As John McElwee wrote at Greenbriar, this film is a delightful treat. The terrific cast, especially Paulette Goddard, all seem like they're having a ball, and the movie has some moments which are laugh-out-loud funny.

I love Leonard Maltin but agree with McElwee that Maltin's two-star review is way off base; Maltin's at least a star too low. McElwee correctly responds to Maltin's criticism that the film is "dated" by saying, "That's half this movie's charm."

The plot is centered around the wartime housing crisis in Washington, D.C., which also inspired the storylines of THE MORE THE MERRIER (1943) and THE DOUGHGIRLS (1944). In some ways the movie also called to mind one of my favorite Jean Arthur comedies, IF YOU COULD ONLY COOK (1935).

Lee Stevens (MacMurray), a toy company executive from Indiana, can't get a D.C. hotel room, so his ditzy but enterprising new secretary, Jane (Goddard), finds them positions as a cook and butler in the home of befuddled Ira Cromwell (Roland Young). It gives Lee and Jane a roof over their heads while Lee tries to close a big deal, and Mr. Cromwell is so grateful to have hired help -- especially beautiful Jane -- that he gives Lee plenty of time off to conduct business.

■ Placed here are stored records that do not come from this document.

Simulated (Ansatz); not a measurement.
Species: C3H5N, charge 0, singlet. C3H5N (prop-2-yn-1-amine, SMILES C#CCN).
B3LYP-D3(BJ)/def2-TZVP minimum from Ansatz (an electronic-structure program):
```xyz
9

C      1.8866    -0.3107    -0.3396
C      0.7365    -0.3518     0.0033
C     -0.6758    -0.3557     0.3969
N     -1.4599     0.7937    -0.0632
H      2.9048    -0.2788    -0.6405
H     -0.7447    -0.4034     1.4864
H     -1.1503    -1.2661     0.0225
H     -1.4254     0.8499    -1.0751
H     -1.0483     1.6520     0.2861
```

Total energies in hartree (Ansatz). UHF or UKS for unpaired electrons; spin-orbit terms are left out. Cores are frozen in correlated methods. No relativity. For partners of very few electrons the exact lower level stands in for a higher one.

Before it's all over, Lee's boss (Edward Arnold) joins him as a butler in the home of Glen Ritchie (Clarence Kolb), the man they hope to do business with. It's all pretty crazy, but it's a stitch from start to finish, with some bright dialogue and funny physical comedy, such as MacMurray's determined pursuit of a strawberry which falls on the table when he's serving dinner.

One of my favorite bits of dialogue had Lee asking a long-suffering waiter "Do you have any recommendations on where we should go?" and the exasperated waiter replies "Yes, but we're not allowed to talk that way to the guests!" It took a full second for the meaning to register, and then I burst out laughing.

One of the things I always appreciate in a movie is a straightforward romance which progresses forward without angst and misunderstandings. Jane is determined in her pursuit of the handsome Lee -- there's a moment when she confesses all the girls at the factory swoon over him, and MacMurray momentarily has a very funny, flattered expression -- and she's also up front with him almost immediately about the way she maneuvered herself into the job. Later on when Lee's fiancee Alice (Hillary Brooke), who's also his boss's daughter, shows up in D.C. and asks if Jane means anything to him, Lee gives a refreshingly honest answer.

Roland Young, Anne Revere, and Edward Arnold all give rib-tickling performances; watching Arnold, playing a businessman, transform himself into the "former butler to the Duke of Belgravia" is quite funny. Young's reactions to Lee's constant requests for days off and Revere's self-importance concerning her military work are also amusing.

The supporting cast includes Marie McDonald, Isabel Randolph, Porter Hall, and Norma Varden, who plays a dinner party guest and curiously is missing from the IMDb cast list. I need to put this in again and see if I can spot Yvonne DeCarlo as a secretary.

The movie was directed by Sidney Lanfield. It runs 83 minutes.

This is another Paramount movie which isn't out on video or DVD, and like the majority of Paramount films of the '30s and '40s, it's very difficult to obtain. (My great thanks to Carrie for making it possible for me to enjoy it!) As I wrote in my review of last weekend's film HOLD BACK THE DAWN (1941), "It's very wrong that hundreds of Paramount films continue to be so hard to access. They're an essential part of American cinema history and our cultural heritage, and they deserve to be widely seen."